[Math] Infeasible solution in Duality and Dual simplex method

Question

Currently I am preparing the Linear Programming exam and I've got some issue to solve these problems. Shortly, suppose some linear program: max $C^{T}X$ s.t. $AX \leq b$, where $A$ is $2 \times 3$ matrix. After adding slack variables $x_4$and $x_5$ to the first and second constraints respective, we have got following tableau.

Current basis: $x_1, x_3$

\begin{array}{rrr}
-z & -4x_2 -x_4 -x_5 =& -12\\
& -x_1 -3x_2 + 11x_4 – x_5 =& -4\\
& 6x_2 + x_3 -3x_4 +2x_5 =& 3\\
& x_j \geq 0 \quad \forall j
\end{array}

(a) Identify the dual solution $y_1, y_2$ corresponding to the current
basis. Is the solution feasible to the dual problem?

My answer>>
I guess (1, 1) may be the solution of dual. However, even if the primal is not optimal, do we just adapt the (negative) coefficient of objective function from the primal (in this problem, negative of $x_4$ and $x_5$ are (1, 1)). And how can I check the feasibility of dual solution?
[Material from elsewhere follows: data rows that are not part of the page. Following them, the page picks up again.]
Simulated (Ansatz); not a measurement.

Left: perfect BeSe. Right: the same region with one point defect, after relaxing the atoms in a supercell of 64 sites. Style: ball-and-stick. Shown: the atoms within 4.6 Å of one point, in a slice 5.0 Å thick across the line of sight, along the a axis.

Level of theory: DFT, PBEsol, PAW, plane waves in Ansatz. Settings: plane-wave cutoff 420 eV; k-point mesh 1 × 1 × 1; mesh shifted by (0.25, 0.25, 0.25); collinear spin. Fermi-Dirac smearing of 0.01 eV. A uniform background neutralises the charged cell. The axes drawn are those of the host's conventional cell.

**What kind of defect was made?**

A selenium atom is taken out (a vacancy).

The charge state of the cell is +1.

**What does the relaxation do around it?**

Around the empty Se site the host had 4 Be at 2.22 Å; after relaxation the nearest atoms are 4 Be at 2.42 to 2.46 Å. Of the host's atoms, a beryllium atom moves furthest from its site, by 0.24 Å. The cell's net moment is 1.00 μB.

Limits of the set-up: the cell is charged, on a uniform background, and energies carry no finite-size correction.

(b) Perform one iteration of the dual simplex method on this tableau.

My answer>>

\begin{array}{rrrrrr|r}
& x_1 & x_2 & x_3 & x_4 & \color{red}{x_5} \\ \hline
\color{red}{x_1} & 1 & -3 & 0 & 11 & \color{red}{-1}& -4\\
x_3 & 0 & 6 & 1 & -3 & 2 & 3\\ \hline
& 0 & -4 & 0 & -1 & -1 & -12\\
\text{ratio} & & 1.33 & & & 1 & 0 &
\end{array}

Leaving variable: $x_1$, entering variable: $x_5$

Current basis: $x_5, x_3$

\begin{array}{rrrrrr|r}
& x_1 & x_2 & x_3 & x_4 & x_5 \\ \hline
x_5 & -1 & 3 & 0 & -11 & 1& 4\\
x_3 & 2 & 0 & 1 & 19 & 0 & -5\\ \hline
& -1 & -1 & 0 & -12 & 0 & -8\\
\end{array}

(c) Can you perform the next dual simplex iteration on the tableau
obtained in (b)? What can be said about the status of the primal LP?
(e.g. finite optimal, unbounded, or infeasible) What about the status
of the dual of the problem?

My answer>>
We could not proceed the dual simplex method anymore. Maybe the status of the primal LP is also infeasible. However, like the problem (a), I don't know how to analyze a dual problem with only this given information.

Answer 1

Your answers are basically correct.

Even if the primal is not optimal, do we just adapt the (negative) coefficient of objective function from the primal.

Yes, the current dual solution can be always obtained in this way.

And how can I check the feasibility of dual solution?

The dual is feasible since all dual variables are non-negative.

[In item c)] how to analyze of dual problem with only this given information?

You can't continue since the dual is unbounded. Thus, by weak duality the primal is infeasible.